You know who you are. If it's any comfort, up until recently I knew who I was too. We've had tonnes of ideas for great novels over the years. Stories we got really excited about, writing or typing at breakneck speed as the inspiration poured out of us and onto the page. We could see it all clearly in our heads; the characters were fresh and three-dimensional, the setting was original and vivid and the plot... oh, the plot even kept us - the lucky pup writing it! - hanging in sweet, sweet suspense. Until - ooh, rough guess here, but - usually about a third-to-halfway through our wonderful, sparkly new novel.

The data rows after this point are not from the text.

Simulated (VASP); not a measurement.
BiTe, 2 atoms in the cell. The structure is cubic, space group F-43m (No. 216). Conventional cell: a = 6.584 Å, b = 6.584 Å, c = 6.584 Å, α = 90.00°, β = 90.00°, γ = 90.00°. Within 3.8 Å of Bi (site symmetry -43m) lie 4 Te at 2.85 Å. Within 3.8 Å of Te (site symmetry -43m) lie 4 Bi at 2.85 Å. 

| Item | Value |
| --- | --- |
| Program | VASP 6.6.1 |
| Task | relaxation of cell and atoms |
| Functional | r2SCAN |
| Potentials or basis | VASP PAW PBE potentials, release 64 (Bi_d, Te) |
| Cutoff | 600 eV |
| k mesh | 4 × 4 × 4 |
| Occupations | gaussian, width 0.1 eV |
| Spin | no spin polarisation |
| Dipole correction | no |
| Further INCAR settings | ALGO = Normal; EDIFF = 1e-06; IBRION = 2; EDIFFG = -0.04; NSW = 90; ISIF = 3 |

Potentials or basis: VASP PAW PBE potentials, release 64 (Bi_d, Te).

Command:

And then, somehow, it all goes a bit pear-shaped. The enthusiasm begins to feel a bit more forced every time we sit down to work on it. The doubts start to creep in; does that plot twist really make sense, or is it just ridiculous? Is this character really likeable, or is she a pain in the arse? (And since she's a bit based on me, would that mean I'm a pain in the arse as well?) With every day that passes, we start to feel less like we're crafting a story and more like we're trying to shore up a building that's destined to collapse from just one wrong smack of our hammer. In the stress of trying to decide if carrying on with it will only increase our chances of breaking it, new ideas start to sprout in our minds - little seeds of characters, settings and plot points for a brand new story... The excitement builds again, the cogs begin whirring - and, like children, we shove the old and worn-out toy to the back of the drawer, so that we can explore the intriguing possibilities of the new one.
It doesn't matter, we tell ourselves; we haven't given up on the old story completely - we've just put it aside for a bit while we work on this new one, which has much more promise. We'll come back to it again someday. Except 'someday' never comes. And the 'new' story that siren-sang us away from the first one goes the same way as its predecessor a few months later - out-charmed by an even newer, even better story. And so it goes on - until that little Work-in-Progress file starts to look more like the Story Graveyard, where novel ideas go to die...
Ring any bells? Of course it does - because this is the thing that happens to so many writers so much of the time, but nobody ever talks about it. Well, certainly not the writers that are finishing books and getting them published, anyway. But here's the secret; that's not because they've never done it. No writer on the planet has ever finished every single novel they've ever started - no, not even writing superhuman Stephen King (and if he claims otherwise I'm afraid I shall not only refuse to believe him but demand some form of proof.) Every writer ever has abandoned at least one novel at some point in their writing lives. Even the most famous and and successful ones. Some of them still do it, even today.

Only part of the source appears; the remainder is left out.